The following is the text of the sermon I preached when I led Evensong on Sunday, 31 August; at Church — St Mary the Virgin, Godmanchester.

Speak, for I am with you
Acts 18:1-16

Lord God, take my words and speak through them, take our minds and think through them, take our hearts and set them on fire with love for you, you who are Father, Son and Holy Spirit. Amen.

Athens
Paul and Silas have set out on a second missionary journey, picking up Timothy along the way. But after being pursued from city to city by some troublemakers, who wanted to harm Paul, he’d gone ahead of the others into Athens, while they stayed a while with the believers in Berea. Paul spoke to a group of philosophers in Athens, but didn’t get a particularly enthusiastic reception. So he moves on to the next town: Corinth.

Corinth
Athens is the more familiar city to most modern ears, but in Paul’s day, Corinth had surpassed it in importance. The Roman military had attacked and destroyed major portions of the city in 146 BC, after its citizens had taken part in an anti-Roman uprising, and it had remained in ruins for a century. But in 46 BC, Julias Caesar passed through, and saw its potential as a Roman colony, so the city was rebuilt.

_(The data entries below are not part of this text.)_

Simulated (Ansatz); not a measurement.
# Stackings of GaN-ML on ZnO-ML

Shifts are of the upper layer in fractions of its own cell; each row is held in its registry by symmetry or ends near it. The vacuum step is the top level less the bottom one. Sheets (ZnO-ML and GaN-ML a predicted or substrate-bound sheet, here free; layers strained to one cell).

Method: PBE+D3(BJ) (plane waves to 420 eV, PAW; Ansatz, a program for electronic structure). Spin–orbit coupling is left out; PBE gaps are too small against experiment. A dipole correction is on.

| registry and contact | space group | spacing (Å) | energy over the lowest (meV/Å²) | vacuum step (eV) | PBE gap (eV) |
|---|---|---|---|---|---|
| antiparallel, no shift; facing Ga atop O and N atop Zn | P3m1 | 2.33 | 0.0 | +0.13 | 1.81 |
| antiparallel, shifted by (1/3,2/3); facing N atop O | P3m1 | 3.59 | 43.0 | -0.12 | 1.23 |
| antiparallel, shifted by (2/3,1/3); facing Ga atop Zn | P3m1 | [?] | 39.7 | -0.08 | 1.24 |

By the time Paul passed through Corinth, it was probably the wealthiest city in Greece — a major multicultural urban centre, with a population of some 750,000 people. It was a bustling seaport on the narrow strip of land that joins the southern part of Greece to the northern part.

In addition to the financial wealth of Corinth, it had a wealth of religious options as well — most of them pagan. A noted temple to Aphrodite, the Greek goddess of love, was there. Prostitution was so rampant in the city, that the Greek word meaning, “Corinthian girl”, came to be a slang term for a promiscuous woman. Corinth was also a centre of homosexuality, with a temple to Apollo, the epitome of male beauty.

The city had no time for a little Jewish tent-maker called Paul, who wanted to tell them about another Jew, called Jesus. Things didn’t look very promising for him, but he persevered.

Friends and enemies
Paul made many friends in Corinth, and many enemies. He stayed with a Jewish husband-and-wife team, Aquila and Prescilla, with whom he shared the trade of tent-makers. They were in Corinth because that’s where they’d gone when, along with the rest of the Roman Jews, Claudius ordered them out of Rome.

It was a custom in New Testament times to teach every Jewish boy a trade. Jesus had been trained as a carpenter. Paul learned the craft of tent making, which involved working with leather, hair and wool. It may be that it was Paul’s shared trade with Aquila and Prescilla that brought them together at first — not necessarily a shared belief in Jesus. That may have come as Paul sat cross-legged in their shop and gossiped the gospel to the customers as he plied his needle.

Evangelising the Corinthians
Paul begins his evangelisation of the Corinthians, by getting involved with the local Jewish community, and its weekly worship. He engages in dialogue with Jews, and with Gentile sympathisers. When Silas and Timothy arrive from Macedonia, they find Paul already fully engrossed in the business of the word, busy testifying to the Jews that the Christ, the life-changing and world-changing Messiah of Jewish expectation, is Jesus.

But he failed to persuade the whole community; Jewish resistance became so strong that Paul gave up on them. Shaking out his garments was akin to shaking the dust off one’s feet, as Jesus had previously instructed his disciples to do when they encountered resistance (Luke 9:5).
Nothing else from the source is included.